After the modification on step 2, this script will install the necessary packages for MariaDB 10.6 where Galera Cluster is included.
4) Once the installation completes on all nodes, we have to stop the cmon service for CMON HA preparation:
systemctl stop cmon
5) Comment cmon cron job temporarily to make sure cmon will not be started automatically (we will enable it back later):
sed -i '/^\*.*pidof/s/^/# /' /etc/cron.d/cmon
6) Run the following command to set the ClusterControl Controller service to listen to all IP addresses:
echo 'RPC_BIND_ADDRESSES="0.0.0.0"' | sudo tee -a /etc/default/cmon
7) Stop the MariaDB service:
systemctl stop mariadb
8) Copy cmon_password
value inside /etc/s9s.conf
on cmon1 to all nodes (we will use cmon1 as the reference node):
cmon_password = "d30bc09b-ecd4-4812-8b56-15e6dd524dee"

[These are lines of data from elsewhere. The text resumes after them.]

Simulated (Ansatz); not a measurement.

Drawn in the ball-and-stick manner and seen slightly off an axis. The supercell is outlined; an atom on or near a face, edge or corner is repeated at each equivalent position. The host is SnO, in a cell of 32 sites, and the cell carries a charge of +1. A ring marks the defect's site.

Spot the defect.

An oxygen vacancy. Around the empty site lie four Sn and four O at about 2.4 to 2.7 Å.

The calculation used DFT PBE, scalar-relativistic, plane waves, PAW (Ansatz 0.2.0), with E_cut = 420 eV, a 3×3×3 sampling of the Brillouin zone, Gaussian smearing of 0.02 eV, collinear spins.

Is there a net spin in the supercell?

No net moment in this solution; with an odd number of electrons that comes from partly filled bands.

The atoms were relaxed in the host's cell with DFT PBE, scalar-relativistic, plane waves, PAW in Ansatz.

9) Set the following lines inside /etc/my.cnf
under the [mysqld]
directive:
cmon1:
wsrep_on = ON
wsrep_node_address = 100.18.98.75 # cmon1 primary IP address
wsrep_provider = '/usr/lib/galera/libgalera_smm.so'
wsrep_provider_options = 'gcache.size=1024M;gmcast.segment=0'
wsrep_cluster_address = gcomm://100.18.98.75,35.208.13.166,202.131.17.88 # All nodes' IP addresses
wsrep_cluster_name = 'CMON_HA_Galera'
wsrep_sst_method = rsync
binlog_format = 'ROW'
cmon2:
wsrep_on = ON
wsrep_node_address = 35.208.13.166 # cmon2 primary IP address
wsrep_provider = '/usr/lib/galera/libgalera_smm.so'
wsrep_provider_options = 'gcache.size=1024M;gmcast.segment=0'
wsrep_cluster_address = gcomm://100.18.98.75,35.208.13.166,202.131.17.88 # All nodes' IP addresses
wsrep_cluster_name = 'CMON_HA_Galera'
wsrep_sst_method = rsync
binlog_format = 'ROW'
cmon3:
wsrep_on = ON
wsrep_node_address = 202.131.17.88 # cmon3 primary IP address
wsrep_provider = '/usr/lib/galera/libgalera_smm.so'
wsrep_provider_options = 'gcache.size=1024M;gmcast.segment=0'
wsrep_cluster_address = gcomm://100.18.98.75,35.208.13.166,202.131.17.88 # All nodes' IP addresses
wsrep_cluster_name = 'CMON_HA_Galera'
wsrep_sst_method = rsync
binlog_format = 'ROW'
10) Bootstrap the Galera cluster on the first node only, cmon1:
galera_new_cluster
11) On the remaining nodes (cmon2 and cmon3), remove the grastate.dat file to force an SST (full syncing) from cmon1 and start the MariaDB Galera service (one node at a time):
rm -f /var/lib/mysql/grastate.dat
systemctl start mysql
12) Verify the Galera Cluster is communicating correctly. On all nodes, you should see the following:
$ mysql -uroot -p -e "show status like 'wsrep%'"
...
| wsrep_cluster_size | 3 |
| wsrep_cluster_status | Primary |
| wsrep_ready | ON |
| wsrep_local_state_comment | Synced |
...
Do not proceed to the next step until you get the same output as above. The cluster status must be Primary and Synced, with the correct cluster size (total number of nodes in a cluster).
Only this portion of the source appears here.